RCMP officer fosters public mistrust in CBC interview
Staff Sergeant conflates traditional values with extremism...
I couldn’t believe a cop would say something so ignorant.
Was this the kind of person I’ve been trying to stand up for all these years? Someone who despises what I believe?
I’ve defended police in Canada more times than I can remember.
I’ve made online petitions, written effective letters of commendation for officers wrongly attacked, and used social media as a platform to support police when they were at their most unpopular, in the wake of George Floyd’s death.
I’ve never been asked to do it, but I do it for Canadians. It’s generally a thankless task, but this is hard to stomach.
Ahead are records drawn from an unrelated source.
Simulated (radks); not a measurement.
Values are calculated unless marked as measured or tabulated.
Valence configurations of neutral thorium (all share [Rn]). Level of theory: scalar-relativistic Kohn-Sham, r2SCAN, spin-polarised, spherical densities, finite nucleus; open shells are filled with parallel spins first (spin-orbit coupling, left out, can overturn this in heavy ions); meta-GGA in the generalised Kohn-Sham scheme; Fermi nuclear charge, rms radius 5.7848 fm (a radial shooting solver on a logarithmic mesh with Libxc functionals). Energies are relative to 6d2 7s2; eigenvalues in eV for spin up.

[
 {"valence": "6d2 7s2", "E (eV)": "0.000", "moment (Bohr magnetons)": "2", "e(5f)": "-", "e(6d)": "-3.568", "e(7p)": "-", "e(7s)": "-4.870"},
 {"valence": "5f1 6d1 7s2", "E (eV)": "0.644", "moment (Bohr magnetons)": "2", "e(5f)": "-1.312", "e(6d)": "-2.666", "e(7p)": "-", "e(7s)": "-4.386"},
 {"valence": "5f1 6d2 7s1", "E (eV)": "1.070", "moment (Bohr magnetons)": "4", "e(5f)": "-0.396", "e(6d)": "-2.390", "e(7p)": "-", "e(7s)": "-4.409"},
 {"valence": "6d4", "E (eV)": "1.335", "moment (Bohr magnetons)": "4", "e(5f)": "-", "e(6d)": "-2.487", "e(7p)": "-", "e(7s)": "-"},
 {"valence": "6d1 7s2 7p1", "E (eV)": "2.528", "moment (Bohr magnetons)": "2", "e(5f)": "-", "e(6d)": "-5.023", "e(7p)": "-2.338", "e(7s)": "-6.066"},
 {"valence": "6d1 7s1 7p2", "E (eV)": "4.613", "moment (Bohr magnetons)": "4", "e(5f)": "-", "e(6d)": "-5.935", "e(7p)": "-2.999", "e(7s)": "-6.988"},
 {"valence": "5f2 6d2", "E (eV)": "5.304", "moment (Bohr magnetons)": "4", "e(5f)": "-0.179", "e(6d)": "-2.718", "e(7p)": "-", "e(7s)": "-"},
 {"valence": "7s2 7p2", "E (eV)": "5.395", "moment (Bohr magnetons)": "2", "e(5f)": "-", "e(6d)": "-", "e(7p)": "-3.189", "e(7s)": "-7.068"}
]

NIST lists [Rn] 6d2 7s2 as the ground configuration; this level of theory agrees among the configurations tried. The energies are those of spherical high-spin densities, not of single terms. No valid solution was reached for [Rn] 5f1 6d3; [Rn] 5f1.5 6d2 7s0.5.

As I discuss in my book, the biggest mistake in the whole “defund the police” movement is that police literally are the line between the preservation of civil society and laissez faire anarchism. Removing police will lead to the loss of innocent lives and you can kiss any kind of public safety goodbye.
You can argue until you’re as blue in the face as that thin blue line, but without that intangible barrier, North Americans are asking for a repeat of the CHAZ/CHOP’s anarchism. A lawlessness based on nothing but the hope that men are at heart “noble savages,” as Jean-Jacques Rousseau (1712-1778) postulated.
As any police officer knows, men are rarely proven to be noble, but quite often can be savage, regardless of gender, race, colour or creed. Thugs come in all hues, shapes and sizes. Experience busts Rousseau’s “noble savage” as fantasy.
The world — and Canada — needs law and order.
In many regards, law and order are based in traditional values.
Traditional values mean an obedience to the law and a respect for the authorities who properly enforce it. Such practices are entirely crucial for a free society, including a liberal democracy like Canada, to function. Police rely on these practices by citizens every day, so they are respected, obeyed, and not contested or attacked for upholding the law.
To have an RCMP officer, regardless of gender, rank or personal beliefs, say:
As RCMP Staff Sergeant Camille Habel did on the CBC, is greatly concerning. It suggests there could be a similar ignorance of ideology among her fellow RCMP officers.
Habel demonstrates a shocking lack of understanding of what exactly traditional values are. Traditional values include respect, obedience and even support for law enforcement. To suggest otherwise is completely false, and in complete discord with the history of traditional conservatism.
The RCMP offered a rationalization for Habel’s comments when contacted by the Western Standard, a news site which frequently espouses such traditional values, and where I contribute as a guest columnist.
The link to that WS article and the RCMP’s response has been scrubbed for reasons unbeknownst to me.
The RCMP’s excuse for the debacle, which I read before the article was scrubbed, was to deny any implication against traditional values. According to the Mounties’ brass, the misinterpreted dialogue in Habel’s CBC interview was meant to explain a rapid change in ideological orientation could be related to a turn toward extremism.
But if that really was the case, and the Staff Sergeant meant no slight against anyone, then Habel should know how to express that concept without demonizing traditional values. It doesn’t take a mastery of the English language to be able to do this, either.
If Staff Sgt. Habel, or any RCMP officer for that matter, cannot do this, in whatever language they speak in public, then they shouldn’t be in public relations. They should be assigned other duties that do not give them the opportunity to worsen relations with the Canadian public, which the RCMP clearly continues to struggle with.
I’ve been trying to make things more amenable between law enforcement and the public, even in the West, where there is a marked distrust for the RCMP.
I’ve been asked during personal phone calls to say whether I trust the RCMP, and, at those times, I said “yes.” Thank you, Staff Sgt. Habel, for making me look the fool. Should I have said something different?
People continue to be scared and mistrustful because of the RCMP’s portrayal in the media and repeated claims of sexual harassment, police brutality, and systemic racism. More rarely, people will have individual experiences that underlie such beliefs.
I’ve been called all sorts of names for sticking up for cops, whether municipal, provincial, or national. I will continue to stand up for them. But I’m a social conservative, and my values are indeed traditional values. I have respect for law enforcement, I obey the law, and I support the police.
However, I cannot support the police when they openly attack not only who I am, but part of the very foundational values that makes law enforcement who they are.
Do the RCMP even understand the history of law and traditional values?
This officer needs to know where their profession comes from, and the people who are responsible for the support police receive today. Until this officer understands those (very basic) concepts, she should not be conducting public relations.